This morning I read a wonderful post on Alex Brown’s excellent blog, Do You Speak Science?, in which he addresses the questions that people search for before landing on his blog.  I liked the idea so much that I decided to write a similar post over here at Inspiring Science.  Let me know what you think of it — if you like the idea, I might make it a (semi-)regular feature!

Despite its title, this blog doesn’t answer a question that recently brought someone here: “Who is an inspirational scientist?”. I think many of the scientists I’ve met (or read) are inspirational, but I’m guessing “inspirational” is being used in a more public sense here.  Off the top of my head, Carl Sagan & Stephen Jay Gould certainly fit the bill. If you’ve got a suggestion, please share it in the comments! (Note: David Attenborough, though incredibly inspirational, isn’t a scientist.)

I was amused to find out that the question “Why do women in different areas like different guys?” led someone to this blog.  I guess I mention sexism & gender issues pretty frequently, and I did write a post entitled Why do men and women want different things?.  Unfortunately, I don’t have an answer for the original question.  Don’t different men/women generally like different people?  I’ve never thought of it as correlating with areas; I thought that’s just how people are.

Someone searching for “Did our ancestors have group sex?” found this blog — probably thanks to my old post Debating our ancestors’ sex lives.  I honestly don’t know the answer to that question (I’m not sure anyone really does!), but I can’t imagine why they wouldn’t have.  Modern humans have group sex, as do some of our closest living relatives, so I’m willing to go out on a limb and guess that our forebears did, too.

Whoever asked “Why is it always the most incompetent people promoted to leadership positions?” (or, similarly, “Why do incompetent people get promoted?”) may have been left unsatisfied by my post about the Peter principle.  If you were looking for emotional release and didn’t get it, I’m sorry.  I can only hope that learning about the inherent problems in how people are promoted made you feel better.

This one isn’t a question, but it was so odd that I decided to include it anyway: “peacock tail breast milk”.  I have no idea what that query is supposed to be about, but I hope my post about sexual selection and the brain satisfied whoever found it.  I’m also really glad I was able to tell someone the name for “the earthly smelling substance after first raining”: petrichor.
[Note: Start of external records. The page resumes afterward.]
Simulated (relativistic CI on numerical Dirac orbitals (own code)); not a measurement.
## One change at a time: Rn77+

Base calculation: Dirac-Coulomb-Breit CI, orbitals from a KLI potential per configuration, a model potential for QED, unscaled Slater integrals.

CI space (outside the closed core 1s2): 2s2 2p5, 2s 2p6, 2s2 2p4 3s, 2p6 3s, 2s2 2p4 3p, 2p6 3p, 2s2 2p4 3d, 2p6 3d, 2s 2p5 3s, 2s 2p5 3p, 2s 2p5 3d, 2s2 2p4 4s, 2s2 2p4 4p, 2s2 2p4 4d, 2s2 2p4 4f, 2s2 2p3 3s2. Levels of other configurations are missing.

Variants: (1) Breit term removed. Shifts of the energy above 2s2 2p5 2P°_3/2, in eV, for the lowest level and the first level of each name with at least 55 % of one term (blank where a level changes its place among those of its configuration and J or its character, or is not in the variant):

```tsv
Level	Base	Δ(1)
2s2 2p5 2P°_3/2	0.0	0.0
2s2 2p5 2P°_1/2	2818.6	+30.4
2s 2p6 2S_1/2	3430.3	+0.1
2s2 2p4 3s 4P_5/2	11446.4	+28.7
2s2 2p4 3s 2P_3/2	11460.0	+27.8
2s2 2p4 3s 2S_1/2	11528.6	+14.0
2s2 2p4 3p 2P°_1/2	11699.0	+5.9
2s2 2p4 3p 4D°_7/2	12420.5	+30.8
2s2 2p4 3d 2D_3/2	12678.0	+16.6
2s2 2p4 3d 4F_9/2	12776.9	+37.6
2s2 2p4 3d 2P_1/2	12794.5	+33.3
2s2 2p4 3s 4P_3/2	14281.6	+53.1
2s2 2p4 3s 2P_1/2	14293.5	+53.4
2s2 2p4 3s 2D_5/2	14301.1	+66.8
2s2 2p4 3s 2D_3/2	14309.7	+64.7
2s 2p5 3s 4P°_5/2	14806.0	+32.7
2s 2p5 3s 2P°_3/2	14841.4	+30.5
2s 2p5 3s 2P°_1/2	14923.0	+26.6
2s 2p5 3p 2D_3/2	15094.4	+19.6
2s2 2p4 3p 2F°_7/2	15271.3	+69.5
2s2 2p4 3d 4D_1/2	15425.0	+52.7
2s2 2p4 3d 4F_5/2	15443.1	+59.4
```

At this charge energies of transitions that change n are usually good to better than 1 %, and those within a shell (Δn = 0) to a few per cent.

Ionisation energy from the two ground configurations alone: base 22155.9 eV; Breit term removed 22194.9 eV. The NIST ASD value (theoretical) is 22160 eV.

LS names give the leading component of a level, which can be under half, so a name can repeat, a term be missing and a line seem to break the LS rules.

I’m guessing it was the discussion about parasites and identity that drew in the person who asked, “What is the natural habitat of an emerald cockroach?”.  I’ve never heard of an Emerald Cockroach (is there such a thing?), but if you were asking about the Emerald Cockroach Wasp, you’re in luck — I’m planning to write a whole post about it!

So, how about you?

  • Have you done any unusual searches lately?  What did you find?
  • What strange searches have led people to your blog (or website)?
  • How did you find Inspiring Science?  What brought you here?